Verifying Hypotheses

Hypotheses bring statistical discipline to your experiments. Each hypothesis couples a verifier (statistical test) with a ranker (function that scores the verifier’s output so treatments can be ordered).

1. Write a Verifier

from crystallize import verifier
from scipy.stats import ttest_ind

@verifier
def welch_t_test(
    baseline: dict[str, list[float]],
    treatment: dict[str, list[float]],
    *,
    alpha: float = 0.05,
) -> dict[str, float | bool]:
    stat, p_value = ttest_ind(
        treatment["total"], baseline["total"], equal_var=False
    )
    return {"p_value": p_value, "significant": p_value < alpha}

baseline and treatment contain the aggregated metrics recorded by your pipeline (values are lists across replicates).
Return any dictionary you like; keys become part of the hypothesis result.
Parameters supplied to the decorated function (e.g., alpha) can be overridden when instantiating the verifier: welch_t_test(alpha=0.01).
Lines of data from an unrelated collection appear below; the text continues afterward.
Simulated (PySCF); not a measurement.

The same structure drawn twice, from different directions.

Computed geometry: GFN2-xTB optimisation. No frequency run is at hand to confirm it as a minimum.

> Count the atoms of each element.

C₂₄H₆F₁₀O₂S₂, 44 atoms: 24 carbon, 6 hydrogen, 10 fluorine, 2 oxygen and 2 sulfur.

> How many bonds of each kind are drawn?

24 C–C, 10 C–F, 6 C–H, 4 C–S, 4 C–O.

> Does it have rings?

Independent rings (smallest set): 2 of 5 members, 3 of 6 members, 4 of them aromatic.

2. Wrap It in a Hypothesis

from crystallize import hypothesis

@hypothesis(verifier=welch_t_test(), metrics="total")
def order_by_p_value(result: dict[str, float]) -> float:
    return result.get("p_value", 1.0)

metrics="total" tells Crystallize to pass only the total metric into the verifier.
The decorated function runs once per treatment and should return a scalar. Smaller values rank higher by default.
Multiple metrics are supported: pass a list of metric names or nested lists for grouped metrics.

3. Attach to an Experiment

experiment = (
    Experiment.builder("hypothesis_demo")
    .datasource(fetch_numbers())
    .add_step(add_delta())
    .add_step(summarize())
    .treatments([boost_total()])
    .hypotheses([order_by_p_value])
    .replicates(16)
    .build()
)

result = experiment.run()
hyp = result.get_hypothesis("order_by_p_value")
print(hyp.results)   # {'boost_total': {'p_value': ..., 'significant': True/False}}
print(hyp.ranking)   # {'best': 'boost_total', 'ordered': ['boost_total']}

Key fields on the returned HypothesisResult:

results: mapping of treatment → verifier output dictionary.
ranking["best"]: treatment name with the lowest ranker value (or None if no treatments were active).
errors: list of verifier failures (exceptions are captured so the run continues).

4. Display in the CLI

The run screen’s Summary tab has a dedicated Hypotheses table that shows significance flags per treatment.
Press S after a run to jump to the summary; disabled treatments are greyed out.
Historical metrics (when ArtifactPlugin(versioned=True)) can be loaded via Toggle All Treatments or persisted summaries.

5. Tips

Hypotheses run after all replicates finish. If you need per-replicate checks, add a pipeline step instead.
Always record the metrics you reference—missing keys raise KeyError. When pipelines return (data, metrics_dict), those metrics are automatically available.
Multiple hypotheses can share the same verifier with different alpha thresholds or metric sets.
Complex ranking logic (e.g., Pareto comparisons) belongs in the ranker function; return a tuple for lexicographic ordering if needed.